Lochee Harp website: www.locheeharp.co.uk
Lochee United website: www.locheeunited.co.uk

Newburgh Juniors FC vs St Johnstone XI
Pre-Season Friendly
FT: 1-3
Attendance: 100 (est.)
Monday 25th July 2011

1. The Clubs

Newburgh Juniors are my hometown club and the team other than St Johnstone I’ve gone to watch the most. Formed in 1909 as Newburgh West End, they dropped the ‘West End’ suffix in 1935 (possibly because it misleadingly suggests the existence of a discernible west end in the town). They’ve reached the semi-final stage of the Scottish Junior Cup twice, in 1962 and 1971; the former of these cup runs saw 3,960 people cram into East Shore Park to watch the home side defeat Irvine Meadow. Sadly Saints can’t even guarantee crowds of this size these days.

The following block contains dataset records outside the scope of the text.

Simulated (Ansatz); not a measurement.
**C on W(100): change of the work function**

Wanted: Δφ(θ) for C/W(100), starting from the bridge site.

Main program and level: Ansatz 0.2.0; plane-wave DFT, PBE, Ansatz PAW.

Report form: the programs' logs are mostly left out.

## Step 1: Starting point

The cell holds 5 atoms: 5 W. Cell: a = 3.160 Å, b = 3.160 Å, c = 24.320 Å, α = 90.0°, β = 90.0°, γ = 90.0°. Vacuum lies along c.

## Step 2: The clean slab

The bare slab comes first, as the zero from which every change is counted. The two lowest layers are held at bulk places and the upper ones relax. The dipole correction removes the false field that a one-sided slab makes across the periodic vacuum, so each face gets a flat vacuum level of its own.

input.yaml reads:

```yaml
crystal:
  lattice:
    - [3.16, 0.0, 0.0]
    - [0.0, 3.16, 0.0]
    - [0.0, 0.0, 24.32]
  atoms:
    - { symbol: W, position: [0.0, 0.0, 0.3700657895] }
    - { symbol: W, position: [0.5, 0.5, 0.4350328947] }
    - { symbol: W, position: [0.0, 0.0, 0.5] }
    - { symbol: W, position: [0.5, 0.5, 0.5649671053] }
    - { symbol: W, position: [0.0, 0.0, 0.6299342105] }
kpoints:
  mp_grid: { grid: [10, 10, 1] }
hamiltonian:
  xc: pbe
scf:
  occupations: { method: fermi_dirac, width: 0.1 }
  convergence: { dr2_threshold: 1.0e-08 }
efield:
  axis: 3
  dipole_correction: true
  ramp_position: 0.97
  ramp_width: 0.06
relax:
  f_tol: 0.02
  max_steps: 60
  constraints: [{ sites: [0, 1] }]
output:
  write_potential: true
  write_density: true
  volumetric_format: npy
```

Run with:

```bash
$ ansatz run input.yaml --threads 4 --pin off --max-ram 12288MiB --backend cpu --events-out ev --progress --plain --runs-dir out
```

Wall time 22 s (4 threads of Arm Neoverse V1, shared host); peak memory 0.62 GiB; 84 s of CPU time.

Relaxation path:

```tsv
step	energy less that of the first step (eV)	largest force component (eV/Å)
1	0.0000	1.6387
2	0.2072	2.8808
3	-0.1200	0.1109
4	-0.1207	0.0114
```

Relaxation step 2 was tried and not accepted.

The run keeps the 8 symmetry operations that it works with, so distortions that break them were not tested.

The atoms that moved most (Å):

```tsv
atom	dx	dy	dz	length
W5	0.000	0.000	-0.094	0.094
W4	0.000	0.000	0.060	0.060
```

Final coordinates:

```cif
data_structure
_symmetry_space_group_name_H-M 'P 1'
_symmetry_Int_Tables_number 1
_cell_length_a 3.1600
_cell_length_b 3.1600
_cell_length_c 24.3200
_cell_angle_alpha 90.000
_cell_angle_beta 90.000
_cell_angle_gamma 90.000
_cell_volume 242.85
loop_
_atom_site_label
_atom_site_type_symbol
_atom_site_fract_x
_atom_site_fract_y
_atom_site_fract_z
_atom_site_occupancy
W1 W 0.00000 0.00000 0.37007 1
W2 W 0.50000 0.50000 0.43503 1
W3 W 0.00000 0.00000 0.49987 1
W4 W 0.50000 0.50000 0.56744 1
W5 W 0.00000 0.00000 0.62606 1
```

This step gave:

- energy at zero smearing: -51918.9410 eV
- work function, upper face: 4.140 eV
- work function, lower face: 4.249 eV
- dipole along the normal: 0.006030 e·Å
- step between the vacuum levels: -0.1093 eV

Newburgh’s fortunes have changed of late and the last few seasons have seen them scrape around the lower reaches of the succinctly named Scottish Junior Football Association East Region Central Division. This is the 3rd year in a row that this fixture has made up part of St Johnstone’s pre-season calendar, it’s usually the under 19’s team with the odd recovering-from-injury first-teamer thrown in. Tonight’s line-up is no exception, the appearance of first team fringe player Stevie May the only real surprise.

2. The Ground

East Shore Park is a tidy little village ground with no lack of rustic charm. An enclosure with a handful of benches runs along the East side of the pitch with a similar, but smaller, pigeon stand facing. Behind the north goal sits a clubhouse containing dressing rooms and a small shop with the usual pie and bovril fayre. Next to this is a grassy embankment which offers a beautiful view of the Ochil Hills. All in all an extremely picturesque setting to watch a game in.

Newburgh (entrance)

A dedicated group of local volunteers have been tirelessly working away at refurbishing the ground over the last couple of years and the results are fantastic – so much so that St Johnstone actually approached Newburgh recently with a view to hiring East Shore Park for their under-19 matches. Unfortunately, however, the pitch is narrower than SFA regulations allow. Entry to league and cup matches for season 2011/12 is £3.

3. The Game

We missed the first half hour due to a late finish at work (Michael) and generally poor timekeeping skills (me). The friendly chap on the gate let us in for a pound each because of this which was very nice of him. We arrived to find St Johnstone a goal up, Newburgh boy Stevie May on the score sheet. This lead was doubled shortly before half time when the ‘Burgh defence went to sleep and were punished with a cut back and a tap in. Infuriatingly I haven’t been able to source any team information for this game so all goals bar the first will have to be credited to anonymous scorers.

Newburgh Juniors (1) - St Johnstone XI (3)

Newburgh made some changes at half-time and came out all guns blazing, piling on pressure and generally keeping Saints under the kosh for the opening third. Their efforts were rewarded with a nicely taken goal, a long ball from a half time sub finding its way into the box where an attacker stooped to head neatly into the corner.Unfortunately for the home side they couldn’t find an equaliser and the scoring was completed midway through the half, Saints breaking quickly to put the game to bed. The goal itself was somewhat strange, both an onrushing Saints striker and the Newburgh goalkeeper failing to properly connect with a low through ball which trundled over the line. There wasn’t much in the way of action in the last 10 minutes and the match as a whole can be accurately summed up as standard issue pre-season stuff.

4. The Banter

It was never gonna rival Barcelona v Real Madrid in terms of atmosphere and was a pleasant evening out rather than a thrilling one. Michael getting asked by a boy of about 5 to take his photo with Stevie May and then trying to let the young lad down gently by subtly implying that a bearded man in his late 20’s asking for the contact details of a child might look a bit strange to the casual observer was a highlight! We took in the match with my Dad and my Uncle Ronnie who, although a season ticket holder, was unable to give us much team information owing to the many new faces and trialists that made up the Newburgh squad.

5. The Verdict

Newburgh look like they could be a force to reckoned with this season and were hugely improved from the team I saw competing this fixture in 2009 and 2010. One of the half-time substitutes, a central midfielder, stood out in particular; strong in the tackle and with bags of pace and passing ability he was at the heart of every Newburgh move in the second half. Stevie May was head and shoulders above anyone else on the pitch and his SPL experience last season shows. I wouldn’t be surprised if he becomes a household name, at least in Scotland, over the next 5 years. A couple of other new faces amongst the Saints youngsters looked pretty handy too, a valid reason to be quietly hopeful for the future as a Saints supporter.